A number of 19th-century textbooks suggest "avenger". For example, Thomas Swinburne Carr writes:
Vindice, avenger. So the minister of justice was termed.
Writing in Latin, the 17th-century commentator Daniel Crespin suggests:
Vindice.] Punitore. Nulli enim tum erant judices, nulli lictores, nulli rerum capitalium vindices, nec ulli carceres.
Crespin uses ultor in a prose rewrite of the sentence:
Prima facta sunt tempora aurea, quæ ultro sine lege ultore nullo servabant fidem et æquum.
Maybe Peter Burman the Elder wrote this:
Vindice nullo] Cum nullus esset, qui mulctam aut pœnam aliis irrogaret, si forte deliquissent.
I gather from all this that a vindex was someone with authority to order a remedy or penalty in a law suit, but unlike iudex, the word evokes notions of vengeance and vindication—English words that derive from its close relatives in Latin. Lewis & Short suggests "avenger, punisher, revenger".
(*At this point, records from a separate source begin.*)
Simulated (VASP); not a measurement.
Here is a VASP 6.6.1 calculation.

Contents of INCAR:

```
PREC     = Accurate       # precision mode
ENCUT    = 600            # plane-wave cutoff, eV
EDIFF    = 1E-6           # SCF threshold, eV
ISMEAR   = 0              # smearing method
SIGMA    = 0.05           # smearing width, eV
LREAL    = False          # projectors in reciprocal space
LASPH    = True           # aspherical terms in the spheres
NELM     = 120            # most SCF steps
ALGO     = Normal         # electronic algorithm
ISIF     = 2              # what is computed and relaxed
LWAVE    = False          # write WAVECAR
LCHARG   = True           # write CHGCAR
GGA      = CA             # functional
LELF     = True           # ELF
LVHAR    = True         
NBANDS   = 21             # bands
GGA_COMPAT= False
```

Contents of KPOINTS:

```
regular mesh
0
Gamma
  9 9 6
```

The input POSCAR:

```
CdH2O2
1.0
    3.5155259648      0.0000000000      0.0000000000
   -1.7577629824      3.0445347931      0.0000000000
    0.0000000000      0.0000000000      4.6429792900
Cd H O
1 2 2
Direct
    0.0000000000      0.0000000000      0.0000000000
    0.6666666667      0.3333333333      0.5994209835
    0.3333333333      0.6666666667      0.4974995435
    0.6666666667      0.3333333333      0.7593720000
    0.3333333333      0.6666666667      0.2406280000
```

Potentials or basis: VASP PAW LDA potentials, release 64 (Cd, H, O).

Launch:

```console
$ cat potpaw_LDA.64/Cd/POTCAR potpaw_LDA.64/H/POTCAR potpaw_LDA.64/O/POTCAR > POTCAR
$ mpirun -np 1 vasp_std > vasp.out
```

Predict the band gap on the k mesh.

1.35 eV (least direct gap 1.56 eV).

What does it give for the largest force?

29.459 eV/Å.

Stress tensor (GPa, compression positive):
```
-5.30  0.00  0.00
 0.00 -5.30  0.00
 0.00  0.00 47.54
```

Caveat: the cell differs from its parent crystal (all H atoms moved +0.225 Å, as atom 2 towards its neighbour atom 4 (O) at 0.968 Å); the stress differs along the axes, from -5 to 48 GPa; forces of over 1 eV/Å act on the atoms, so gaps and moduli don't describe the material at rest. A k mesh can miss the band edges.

The more of these commentaries I read, the less sure I am of who wrote them, but this rather idiosyncratic one:
Vindice nullo, nemine scelera coercente
suggests to me someone like a sheriff, who keeps criminals "in line" by a credible threat of force—not needed in the Golden Age, since people then were loyal and upright sponte sua. Since the Golden Age itself, not the people, is the grammatical subject of the sentence, and "protector" in English carries the unwanted suggestion that the Golden Age might have needed protection, this suggests a liberal but accurate translation of vindice nullo that might do justice to all of the above: without coercion.